The exact timing and positioning of the low is uncertain but it does look like one will
form. All the models agree with the exception of NGP which just has a front moving
through. I would tend to disagree with this given the favourable conditions for low
formation.
The weather associated with this low pressure system is a bit uncertain at this stage.
Given that the low is forecasted to be slow moving once it forms, heavy falls of rain are
possible. But note, this is very dependant on where the low falls as the wind flows over
SE Australia in these situations can greatly effect rainfall patterns. Where and how much
rain will become more clear as the event nears.
Cold air thunderstorms are also a possibility with this system, although these are most
likely to occur on the western flank of the low, with the best area looking like been SE
and Central SA. |
| 18 |
Andrew McDonald |
Cape
Liptrap: Tony Middleton recorded sustained winds of 105km/h and a maximum gust of
115km/h!!!! |
| 18 |
Laurier Williams (NSW) |
Wilsons Prom
recorded a top gust on Saturday of 132km/h at noon, with a mean speed at that time of 91.
Kingfish B oil rig offshore from Sale had 109km/h at 15.40, which is over open water with
no venturi effects from the local topography to increase the speed. |
| 18 |
Lindsay Smail |
It's been a
long time since I've had anything worthwhile to report, but a top windspeed of 130 kph was
recorded at Lovely Banks (10 km NE of Geelong CBD)at 11.30 pm on Friday, 16th, together
with gusts up to 118 kph at Point Lonsdale just earlier. The storms associated with the
cold front brought between 12 and 26 mm rain across the Geelong region, and quite a bit of
structural damage was caused at the exposed Clifton Springs on the S shore of Corio Bay. |
| 18 |
|
Added JCU
movies (Australia & SE Australia) tracking the passage of the low from its formation
till now at Low Pressure System |
| 18 |
Clyve Herbert |
The nice
looking low just south of Gabo Is has a curious signature and similarity to the system
that devastated the Sydney Hobart yacht race a couple of years ago, a careful scrutiny
also shows a very small clear central area almost like a weak eye |
| 17 |
Blair Trewin |
It looks
like most of the precipitation has actually ended up being on the eastern flank of the
low, not quite what I'd expected - the heaviest falls have been in north-central and
north-western Tasmania, a classic 'humid northerly' signal (90mm at Erriba, and plenty of
other places that cracked the half-century; 37 at Launceston). This rain will be very
welcome - I was in eastern Tasmania a couple of weeks ago and quite substantial
rivers were completely dry - although the east and south-east seems to have got totals in
the teens, better than nothing but not an enormous amount of use without follow-up.
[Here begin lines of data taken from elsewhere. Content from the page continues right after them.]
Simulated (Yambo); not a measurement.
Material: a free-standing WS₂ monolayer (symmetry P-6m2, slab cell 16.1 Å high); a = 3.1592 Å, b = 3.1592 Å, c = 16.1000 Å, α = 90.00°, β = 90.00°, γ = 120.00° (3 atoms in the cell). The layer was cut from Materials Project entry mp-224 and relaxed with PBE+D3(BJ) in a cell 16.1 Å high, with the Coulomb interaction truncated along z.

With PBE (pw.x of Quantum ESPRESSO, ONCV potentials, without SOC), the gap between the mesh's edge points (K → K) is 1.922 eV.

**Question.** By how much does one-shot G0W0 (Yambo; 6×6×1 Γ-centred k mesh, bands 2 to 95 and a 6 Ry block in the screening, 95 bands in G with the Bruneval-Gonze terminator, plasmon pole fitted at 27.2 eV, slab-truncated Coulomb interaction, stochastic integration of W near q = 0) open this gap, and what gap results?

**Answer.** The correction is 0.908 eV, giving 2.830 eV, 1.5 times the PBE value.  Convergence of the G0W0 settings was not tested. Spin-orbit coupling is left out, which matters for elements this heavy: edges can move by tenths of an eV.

The only Victorian falls near 50 seem to have been in the Otways, far south Gippsland and
the north-east highlands, although east Gippsland may get another round today. 12mm
in central Melbourne. Most of the eastern suburbs did better than that, with a band of 30+
stretching from Moorabbin to Mt. Dandenong. There was a bit of local flash flooding on the
roads around Eltham but I suspect that had more to do with leaves in drains than heaviness
of precipitation.
On another tack, it looks like the run of 20+ days will end at 78; 16.7 with heavy
cloud at the moment (12.20), strong south-westerlies, and it's hard to see it creeping up
another 3.3 in the next 3-4 hours. |
| 16 |
|
Images of the passage of the front
through Central Victoria - 16th March 2001 |
| 16 |
Clyve Herbert |
Some
vorticity developing near Mt Gambier at the moment underneath a cold pool, some nice
banding of cloud lines also, looks to be moving east south east, my pressure here at
Leopold reached 999hpa at 2130hrs just ahead of the cold front, this system is interesting
with multiple cloud bands associated with pre frontal troughs,all at different levels! |
| 16 |
Clyve Herbert |
A look at
the cloud band over Victoria at 1430hrs shows some potential cyclogenisis,at the moment
the large cloud band moving through northern Victoria has started to "pivot"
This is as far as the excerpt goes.